Elisha Cook Tribute

"Movie Magazine International" Tribute

By Monica Sullivan


Movie nostalgia became big business in the early seventies & swept in with the new boom was a revival of "Liberty Magazine" which devoted entire issues to the Golden Age Of Hollywood during its five-year run. The cover of one such issue listed dozens of luminaries including Elisha Cook. WHO WAS ELISHA COOK? A reader asked in the next issue, and a photograph was duly published. Nearly everyone who loves movies knows who Elisha Cook is, but, as with many unsung character actors, they don't know that they know him. But think Wilmer, the resentful henchman of genial Casper Gutman, who kicked Sam Spade in the head simply because Spade wouldn't stop riding him. THEN Cook's face and voice swim into focus.

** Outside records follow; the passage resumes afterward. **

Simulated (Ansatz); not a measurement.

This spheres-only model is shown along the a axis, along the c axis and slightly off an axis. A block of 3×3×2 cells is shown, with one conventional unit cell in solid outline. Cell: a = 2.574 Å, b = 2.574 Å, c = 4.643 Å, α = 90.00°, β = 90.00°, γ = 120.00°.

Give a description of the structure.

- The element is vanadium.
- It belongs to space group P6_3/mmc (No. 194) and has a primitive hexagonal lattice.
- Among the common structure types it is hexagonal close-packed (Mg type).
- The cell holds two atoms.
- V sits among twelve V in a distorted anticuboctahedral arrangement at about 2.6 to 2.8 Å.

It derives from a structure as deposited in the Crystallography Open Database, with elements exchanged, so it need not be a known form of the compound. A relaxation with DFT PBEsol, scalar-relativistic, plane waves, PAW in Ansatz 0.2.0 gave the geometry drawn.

For many years, Cook was the sole surviving cast member of "The Maltese Falcon": the other characters treated him like a kid, even though he was well into middle age by then. But Cook was short, with a youthful face, so audiences accepted him in adolescent and young adult roles for many years. Cook appreciated but resisted nostalgic inquiries about his long career: if you asked him how he prepared for his greatest roles, he was likely to answer: "I don't know. I read the script." He might recall his dialogue from a Boris Ingster classic like 1940's "Stranger On The Third Floor", but nothing else about making the first true film noir. "Whatever they write, that's what I portray, the best I can," Cook would say, not with slightly disowned vanity, but with absolute conviction. According to Cook, his trade secret for playing a good onscreen villain was "Good writing and directing. If you don't have those things, forget it, you've got nothing. I don't care how good you are." It was more than that for this lifelong admirer, though. Franchot Tone was billed way above Cook in Robert Siodmak's "Phantom Lady", but who can forget the famous drumming sequence when Cook risked 1943 Production Code censors to show how he really felt about Ella Raines?

Although Cook gave all the credit for a breathtaking night sequence to his 1947 director Robert Wise and fellow players Lawrence Tierney and Esther Howard, "Born To Kill's" moral dilemma was more consistently revealed by Claire Trevor and Elisha Cook. Sterling Hayden and Coleen Gray did a good job in 1956's "The Killing" but for me the real stars of this vintage Stanley Kubrick noir are Marie Windsor and Elisha Cook. Cook explained that he liked playing shady characters or bums which may explain why he didn't sweeten them, he fully accepted their values while the cameras were rolling and returned to his won modest, hard-working self off-screen. Towards the end of his life, he didn't even live in Hollywood, but that didn't stop producers from calling: in the eighties, he played Ice-Pick opposite Tom Selleck on "Magnum, P.I." Who was Elisha Cook?: For many years he was my favourite living character actor and along with Humphrey Bogart and Sydney Greenstreet, he's gonna live forever...on film.